Experimental Section

Materials and Synthesizing Methods

Fluorine-doped tin oxide (FTO, Solaronix, 15 Ω/square)-coated glass substrates were patterned with zinc powder and diluted hydrochloric acid. Provided substrates were successively cleaned by sonication in 2% Hellmanex water solution, deionized water, ethanol, acetone, and isopropanol for 10 min. After sintering at 450 °C for 15 min, UV-ozone treatment was performed to remove the possible residual contaminants.

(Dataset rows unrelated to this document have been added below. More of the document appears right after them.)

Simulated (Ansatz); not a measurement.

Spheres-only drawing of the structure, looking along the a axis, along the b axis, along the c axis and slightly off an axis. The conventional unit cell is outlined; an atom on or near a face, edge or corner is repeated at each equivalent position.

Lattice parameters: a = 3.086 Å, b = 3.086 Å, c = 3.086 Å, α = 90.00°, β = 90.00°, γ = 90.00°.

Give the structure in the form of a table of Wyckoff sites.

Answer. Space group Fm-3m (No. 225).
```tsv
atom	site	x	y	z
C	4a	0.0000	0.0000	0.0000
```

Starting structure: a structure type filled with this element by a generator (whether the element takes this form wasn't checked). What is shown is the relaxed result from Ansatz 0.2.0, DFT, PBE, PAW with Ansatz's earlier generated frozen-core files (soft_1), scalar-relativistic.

In order to deposit a TiO2 hole-blocking layer on FTO substrates, a 0.15 M TTIP (97% Merck, Germany) solution in ethanol was spin-coated at 2000 rpm, for 30 s and followed by sintering at 500 °C for 1 h. Afterward, a commercial TiO2 paste (IRASOL PST-20 T) diluted in ethanol (1:5.5 W ratio) and was spin-coated on the FTO/compact TiO2 layer at 4000 rpm for 30 s and annealed at 500 °C for 30 min. Before perovskite deposition, FTO/block-TiO2/meso-TiO2 substrates were treated with the UV-ozone for 5 min.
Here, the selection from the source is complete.